In their Franchise Disclosure Document (FDD), franchisors must include a significant amount of information, which is then shared with prospective franchisees, regulators, and lenders. This information includes start-up costs, fees, royalties, the number of units that opened/closed/transferred, obligations by both parties, legal activities, intellectual property, management backgrounds, information about owners, financial performance, territories, franchisor support, and more.

Reporting on the health of the franchisor-franchisee relationship and franchisee satisfaction is omitted. It is important to realize this.

Two of the most arguably most important indicators of brand trajectory are a strong franchisor-franchisee relationship and franchisee satisfaction. And yet, these are not openly documented or mentioned anywhere in the FDD. This is an interesting gap in the current FDD structure, which regulators mandate. 

If there are a large number of exits, or numerous disclosed litigation issues, or heavy management turnover from year to year, then a brand’s problems are visible in the FDD. But in many cases, growing trouble is not visible within the context of the FDD. 
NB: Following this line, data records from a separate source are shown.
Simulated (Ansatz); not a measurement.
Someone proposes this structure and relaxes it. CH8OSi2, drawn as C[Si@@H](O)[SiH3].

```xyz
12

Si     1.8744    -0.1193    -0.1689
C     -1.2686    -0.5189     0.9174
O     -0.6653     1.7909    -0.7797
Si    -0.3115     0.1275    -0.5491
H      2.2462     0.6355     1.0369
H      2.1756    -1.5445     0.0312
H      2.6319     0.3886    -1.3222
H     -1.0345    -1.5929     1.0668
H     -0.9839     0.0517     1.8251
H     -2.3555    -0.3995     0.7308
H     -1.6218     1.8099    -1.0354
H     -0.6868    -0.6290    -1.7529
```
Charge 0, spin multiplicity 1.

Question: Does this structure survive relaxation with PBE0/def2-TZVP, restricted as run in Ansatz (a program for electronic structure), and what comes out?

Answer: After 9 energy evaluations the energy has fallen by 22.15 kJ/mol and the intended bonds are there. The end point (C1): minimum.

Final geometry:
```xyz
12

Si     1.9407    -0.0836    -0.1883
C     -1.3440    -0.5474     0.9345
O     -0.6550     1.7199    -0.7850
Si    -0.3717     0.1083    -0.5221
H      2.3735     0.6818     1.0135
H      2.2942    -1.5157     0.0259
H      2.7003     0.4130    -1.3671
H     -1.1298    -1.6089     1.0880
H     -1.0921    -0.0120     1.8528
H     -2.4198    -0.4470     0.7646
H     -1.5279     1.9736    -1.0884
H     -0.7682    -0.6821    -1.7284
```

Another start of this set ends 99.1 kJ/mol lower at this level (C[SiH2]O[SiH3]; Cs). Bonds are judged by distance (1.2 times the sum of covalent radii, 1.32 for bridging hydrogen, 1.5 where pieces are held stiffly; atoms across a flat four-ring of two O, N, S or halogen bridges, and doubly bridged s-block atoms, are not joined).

The FDD might convey quite the opposite impression to outsiders. For example, insiders know that in a strong franchise, most franchisees want to expand. Prospective owners without franchise experience might see multiple new territory sales as a signal of strength. It is essential to know why existing owners aren’t expanding instead. Lack of litigation isn’t automatically a positive signal. Low management turnover doesn’t mean strong value creation for franchisees. Lack of closures doesn’t equal franchisee profitability. 

With more than 4,000 active franchise brands, it would not be an overstatement to say that there are possibly hundreds of franchise brands that are stalled out or headed for trouble in plain view. They may have reasonably healthy balance sheets, low corporate turnover, and little or no disclosed litigation. But ‘calm’ on the surface can cover up significant underlying structural, profitability, brand, or franchisor-franchisee relationship problems. It is imperative for prospective franchisees to speak to as many current and past franchisees as possible. Franchisees are the best possible source of information about a brand and what it’s really like to be a franchisee of that brand. Is the brand likely to grow in the long term? Would they do it all over again? Do they like working with corporate?

Since it can be hard to speak to every franchisee, any sensible franchise purchase process should also include reviewing franchisee surveys – ideally conducted by an outside third party such as Franchise Business Review. Surveys document the health of the franchisee-franchisor relationship across many touchpoints. Good surveys poll about brand strength, marketing execution, technology infrastructure and direction, trust in the corporate team, fees, value delivered, and other vital topics. This franchisee scorecard is the critical missing element that you will not find in the FDD.

Look closely at the report and really try to understand what’s captured. Use the information to ask questions when you speak to the franchisor team and franchisees. Find out how the management team uses the survey to improve. What feedback did they receive in the past, and what changed as a result? Are franchisee survey results baked into corporate compensation or performance evaluation? How do results compare to competitors?